NASHVILLE, Tenn. - Efforts to raise the minimum wage to $15 an hour are picking up steam, with California and New York approving plans to phase in the wage. Research is showing a higher wage could have benefits that reach far beyond families' monthly budgets as well. A report by the White House Council of Economic Advisors finds raising the federal minimum wage would lead to reductions in crime.

Rebecca Vallas, the managing director of the Poverty to Prosperity Program with the Center for American Progress, said expanding the Earned Income Tax Credit (EITC), to include adults without dependents could cut crime rates even further.

"Policies that raise wages, whether raising the minimum wage or expanding the EITC, ideally both, because those two policies go hand in hand, can both prevent recidivism and lower the rate of first-time offenses," she said.

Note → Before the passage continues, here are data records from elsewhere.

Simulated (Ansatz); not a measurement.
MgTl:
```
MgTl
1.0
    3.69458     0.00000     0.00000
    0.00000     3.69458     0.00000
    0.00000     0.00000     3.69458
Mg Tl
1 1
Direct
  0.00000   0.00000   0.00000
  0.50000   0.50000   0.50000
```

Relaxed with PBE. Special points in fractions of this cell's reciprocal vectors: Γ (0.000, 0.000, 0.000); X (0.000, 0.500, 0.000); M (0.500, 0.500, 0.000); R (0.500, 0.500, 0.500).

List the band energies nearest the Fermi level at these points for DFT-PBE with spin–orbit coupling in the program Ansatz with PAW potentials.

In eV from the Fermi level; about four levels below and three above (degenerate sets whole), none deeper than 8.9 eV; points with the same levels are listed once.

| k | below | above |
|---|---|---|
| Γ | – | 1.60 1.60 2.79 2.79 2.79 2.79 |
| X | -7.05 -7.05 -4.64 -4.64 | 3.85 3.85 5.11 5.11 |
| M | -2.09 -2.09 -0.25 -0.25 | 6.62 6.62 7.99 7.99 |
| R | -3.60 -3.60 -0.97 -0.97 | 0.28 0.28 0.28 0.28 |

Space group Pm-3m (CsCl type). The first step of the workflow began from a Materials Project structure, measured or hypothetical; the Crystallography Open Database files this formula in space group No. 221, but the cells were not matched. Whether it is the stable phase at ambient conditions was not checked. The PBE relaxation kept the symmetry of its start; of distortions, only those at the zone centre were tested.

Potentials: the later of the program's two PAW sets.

Tennessee's minimum wage is $7.25 an hour, but advocates say that's not nearly enough for families to make ends meet. The Center for American Progress said an estimated 70-100 million Americans have criminal records, and nearly half of all children have a parent with a criminal record.

Vallas said it seems logical enough, if people make enough to make ends meet, they're less likely to take desperate measures that land them in jail, with lifelong consequences.

"That really means that now, research shows that a comprehensive criminal justice reform agenda must not only include addressing barriers to employment for workers with criminal records, it should also include policies to ensure that jobs pay a fair living wage," she added.

Twenty-nine states, the District of Columbia, and some cities have raised their minimum wages above the federal level of $7.25 per hour. Residents of the remaining 21 states have been stuck at $7.25 for seven years.